Catholic Activity: Celebrating for the Feast of St. John Damascene
December 4 is the feast of St. John Damascene, also known as John of Damascus or the Doctor of Christian Art. Here are some suggestions for celebrating this feast.
Iconoclasm (Eikonoklasmos, "Image-breaking") is the name of the heresy that disturbed the peace of the Eastern Church in the eighth and ninth centuries. This heresy rejected as superstition the use of religious images and advocated their destruction. It was occasioned by the rise of Islam, which considers all sacred images idolatrous. This idea was declared heretical by the Second Council of Nicea in 787.
In modern times we think nothing of seeing or obtaining religious art for our church and home. We just need a local religious store, a catalog or an internet site and we can own any pictures or statues we like. During the time of this heresy, icons and other religious art was ripped from homes and churches and smashed and burned. Many great works of art were destroyed due to extreme religious fervor.
St. John Damascene was a great preserver of Christian art, and is also called the "Doctor of Christian Art." We should appreciate his contribution to our Church's heritage. Today would be a great day to begin the study of religious art, especially by some of the greatest artists such as Raphael, Michelangelo, Titian, and El Greco, to name a few. Another area to study would be religious icons. Icons, although one dimensional and quite different from realistic art, carry deep symbolic meanings in every detail.

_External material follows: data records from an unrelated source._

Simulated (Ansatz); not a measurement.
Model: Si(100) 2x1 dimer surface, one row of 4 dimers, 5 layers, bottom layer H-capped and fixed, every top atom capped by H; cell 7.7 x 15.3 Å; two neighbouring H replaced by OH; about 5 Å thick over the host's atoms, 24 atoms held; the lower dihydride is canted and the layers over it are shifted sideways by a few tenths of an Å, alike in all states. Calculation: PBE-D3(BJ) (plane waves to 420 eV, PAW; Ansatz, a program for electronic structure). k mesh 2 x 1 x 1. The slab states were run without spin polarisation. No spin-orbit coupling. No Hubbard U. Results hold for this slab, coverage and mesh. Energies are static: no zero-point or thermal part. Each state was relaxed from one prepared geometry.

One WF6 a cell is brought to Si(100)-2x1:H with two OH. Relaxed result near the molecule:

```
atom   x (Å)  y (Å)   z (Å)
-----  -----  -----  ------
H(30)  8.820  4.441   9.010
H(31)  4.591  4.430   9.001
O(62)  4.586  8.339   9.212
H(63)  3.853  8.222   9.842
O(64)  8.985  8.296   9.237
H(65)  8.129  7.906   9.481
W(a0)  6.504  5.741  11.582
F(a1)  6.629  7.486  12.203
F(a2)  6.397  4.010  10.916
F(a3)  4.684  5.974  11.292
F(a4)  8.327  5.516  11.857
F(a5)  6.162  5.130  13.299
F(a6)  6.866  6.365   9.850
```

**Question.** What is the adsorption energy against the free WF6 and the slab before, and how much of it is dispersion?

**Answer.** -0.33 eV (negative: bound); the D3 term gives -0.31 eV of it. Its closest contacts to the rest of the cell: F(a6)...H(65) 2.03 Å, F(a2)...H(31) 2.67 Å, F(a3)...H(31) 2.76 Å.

Why not throw an art appreciation party? Try to get copies of some religious paintings to display throughout the room, with short explanations and meditations on the artist and work (Sister Wendy Beckett has several books and videos that give great insight into understanding the paintings). Serve wine and cheese and other "sophisticated" hors d'oeuvre. This can be a party for all ages, depending on the refreshments!